- linux
- l1
- runbook
- linux-memory-management --- Portal | Level: L1: Foundations | Topics: Linux Memory Management | Domain: Linux
Runbook: OOM Killer Activated¶
| Field | Value |
|---|---|
| Domain | Linux |
| Alert | node_vmstat_oom_kill > 0 or dmesg shows "Out of memory: Killed process" |
| Severity | P1 |
| Est. Resolution Time | 20-40 minutes |
| Escalation Timeout | 30 minutes — page if not resolved |
| Last Tested | 2026-03-19 |
| Prerequisites | SSH access to the node, sudo or root access, access to process metrics (Prometheus or top) |
Quick Assessment (30 seconds)¶
# Run this first — it tells you the scope of the problem
free -h && dmesg | grep -i "oom\|killed process" | tail -20
Step 1: Check dmesg for OOM Kill Events¶
Why: The kernel logs exactly which process was killed, its PID, how much memory it used, and what the system-wide memory state was at the time of the kill.

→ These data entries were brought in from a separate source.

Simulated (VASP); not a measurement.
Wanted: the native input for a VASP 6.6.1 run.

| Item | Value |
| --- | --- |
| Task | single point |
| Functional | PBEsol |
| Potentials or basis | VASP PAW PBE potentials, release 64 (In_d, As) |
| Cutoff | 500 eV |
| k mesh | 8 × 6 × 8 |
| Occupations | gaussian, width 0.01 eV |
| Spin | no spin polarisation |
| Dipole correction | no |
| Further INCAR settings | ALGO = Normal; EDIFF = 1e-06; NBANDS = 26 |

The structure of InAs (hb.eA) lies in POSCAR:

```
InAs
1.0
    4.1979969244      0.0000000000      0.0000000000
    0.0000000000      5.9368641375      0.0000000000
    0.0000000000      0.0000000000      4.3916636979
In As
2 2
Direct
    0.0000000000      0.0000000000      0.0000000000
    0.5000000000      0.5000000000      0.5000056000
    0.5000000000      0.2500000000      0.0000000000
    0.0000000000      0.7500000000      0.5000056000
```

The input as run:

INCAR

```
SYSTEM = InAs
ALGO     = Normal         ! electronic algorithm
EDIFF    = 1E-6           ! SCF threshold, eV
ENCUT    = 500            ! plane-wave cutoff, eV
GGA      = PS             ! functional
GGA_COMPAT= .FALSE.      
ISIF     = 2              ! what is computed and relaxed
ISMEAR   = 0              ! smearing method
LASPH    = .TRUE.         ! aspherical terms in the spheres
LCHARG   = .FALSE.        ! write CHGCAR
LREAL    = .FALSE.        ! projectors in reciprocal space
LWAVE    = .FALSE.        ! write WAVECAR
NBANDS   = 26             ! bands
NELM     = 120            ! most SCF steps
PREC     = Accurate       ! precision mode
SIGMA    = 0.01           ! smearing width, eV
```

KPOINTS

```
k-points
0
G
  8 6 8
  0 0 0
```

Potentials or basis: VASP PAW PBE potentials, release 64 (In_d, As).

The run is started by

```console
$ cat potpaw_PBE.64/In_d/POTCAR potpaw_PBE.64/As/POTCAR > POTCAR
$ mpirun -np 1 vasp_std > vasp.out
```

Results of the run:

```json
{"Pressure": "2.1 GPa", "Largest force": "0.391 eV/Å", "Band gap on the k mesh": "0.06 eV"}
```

# Show all OOM events from the current boot
sudo dmesg | grep -i "out of memory\|oom_kill\|killed process" | tail -30
# More detailed: show the full OOM block including memory map
sudo dmesg | grep -B5 -A20 "Out of memory"
# Check systemd journal for OOM events (persists across reboots)
sudo journalctl -k | grep -i "oom\|killed process" | tail -30
[12345.678901] Out of memory: Killed process 12345 (java) total-vm:4096000kB, anon-rss:3900000kB, file-rss:10000kB
[12345.678902] oom_reaper: reaped process 12345 (java), now anon-rss:0kB, file-rss:0kB
/var/log/syslog or /var/log/kern.log for historical OOM messages.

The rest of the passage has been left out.